How likely is it that the Democrats can find 60 votes for cloture (on health care or anything else) even if they don't have 60 votes for passage? That is, what are the chances for yes/no votes: yes on cloture, no on the bill? It's a long post, so I'll give the answer up top: on slim evidence, I'd say that it is definitely possible, although not the most likely end game.
As I said earlier, there's very little evidence on this question. It's still early in this Congress, and any evidence from previous Congresses may not hold, since there's never been a sixty Senator majority during the filibuster-everything era. A lot of the question turns on the perceptions of individual Senators when faced with, basically, a new situation -- if they are afraid of the consequences of voting for a bill, but also afraid of defying their party, can they finesse it by voting for cloture and against the bill? Note that there's no "correct" answer here; the question is not whether how voters will eventually act, but how Senators now believe voters will act in the future.
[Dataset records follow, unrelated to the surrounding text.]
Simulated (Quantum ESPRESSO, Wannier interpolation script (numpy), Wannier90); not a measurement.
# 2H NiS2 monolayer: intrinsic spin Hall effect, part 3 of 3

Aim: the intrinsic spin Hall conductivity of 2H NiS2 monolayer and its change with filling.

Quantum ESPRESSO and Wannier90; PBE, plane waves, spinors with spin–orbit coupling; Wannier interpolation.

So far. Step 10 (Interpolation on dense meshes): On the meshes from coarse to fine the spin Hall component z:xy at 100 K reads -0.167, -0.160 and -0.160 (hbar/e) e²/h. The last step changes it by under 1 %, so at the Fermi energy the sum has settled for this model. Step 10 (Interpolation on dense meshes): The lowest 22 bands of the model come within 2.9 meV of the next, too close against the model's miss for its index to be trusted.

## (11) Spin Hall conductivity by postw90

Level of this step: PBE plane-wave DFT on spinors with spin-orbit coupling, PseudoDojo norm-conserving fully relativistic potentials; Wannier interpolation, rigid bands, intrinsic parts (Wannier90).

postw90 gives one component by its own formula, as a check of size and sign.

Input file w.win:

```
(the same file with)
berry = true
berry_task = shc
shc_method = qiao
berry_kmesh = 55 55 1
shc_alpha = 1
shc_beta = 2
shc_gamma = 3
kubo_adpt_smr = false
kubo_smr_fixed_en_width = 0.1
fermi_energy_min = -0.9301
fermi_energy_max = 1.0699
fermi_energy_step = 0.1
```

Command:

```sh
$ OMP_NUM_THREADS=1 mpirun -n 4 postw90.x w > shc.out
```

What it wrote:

What would be nice is if we had lots of pairs like the Cass Sunstein nomination, in which the cloture vote and the confirmation vote were substantively the same. Unfortunately, looking through the various cloture votes this year (and I count twenty-four so far; Yikes!), most of them don't meet that standard. In several cases, after cloture succeeds the vote on the underlying bill or amendment passes by voice vote. In others, the filibuster is on the motion to proceed (that is, to begin work on the bill); since subsequent amendments can change things, it isn't going to be clear what a yes/no vote really means (it could mean yes on the bill brought to the floor, but no on the bill as amended, instead of what we're interested in -- Senators willing to vote for cloture but not willing to support the exact same bill).
Here's what we have: in addition to the three yes/no Democrats on Sunstein, I can find only a couple of other fairly clear yes/no cases: Sanders again on the Supplemental bill in May, and perhaps Tim Johnson on the credit bill, also in May. On the other hand, there aren't all that many no/no votes, either; there are only a handful of Democratic votes against cloture all year.
It's probably worth mentioning that few cloture votes have been close. Twice this year Democrats failed to get cloture on the first try because of absent Senators; in one of those cases, a nomination apparently passed by voice vote eventually, while in the other case there must have been additional negotiations, because the second cloture vote wasn't close at all. There were four filibusters ended with 61 or 62 votes. But the really interesting one is certainly Sunstein, who might not have been confirmed without the three Democratic yes/no Senators. It's not clear; 57 Senators voted to confirm, and two "yes" Democrats missed the final vote, so that gets to 59. To beat the filibuster, Sunstein needed those 59 plus one of the four yes/no Senators: three of whom were Democrats. That's all I can get from roll call votes; I'd very much like to see some reporting on it.
The first conclusion, then, is that the Democrats are not bringing bills and nominations to the floor that draw cloture votes unless there is little or no Democratic opposition. The second conclusion is that there does appear to be at least a possibility of bills (and nominations) passing by means of yes/no voting: that is, Democrats may be able to get cloture on a bill that does not have 60 votes for passage because some Democrats may be open to voting for cloture and against the underlying bill. It's a possibility, but from what we know now it is not the most likely outcome.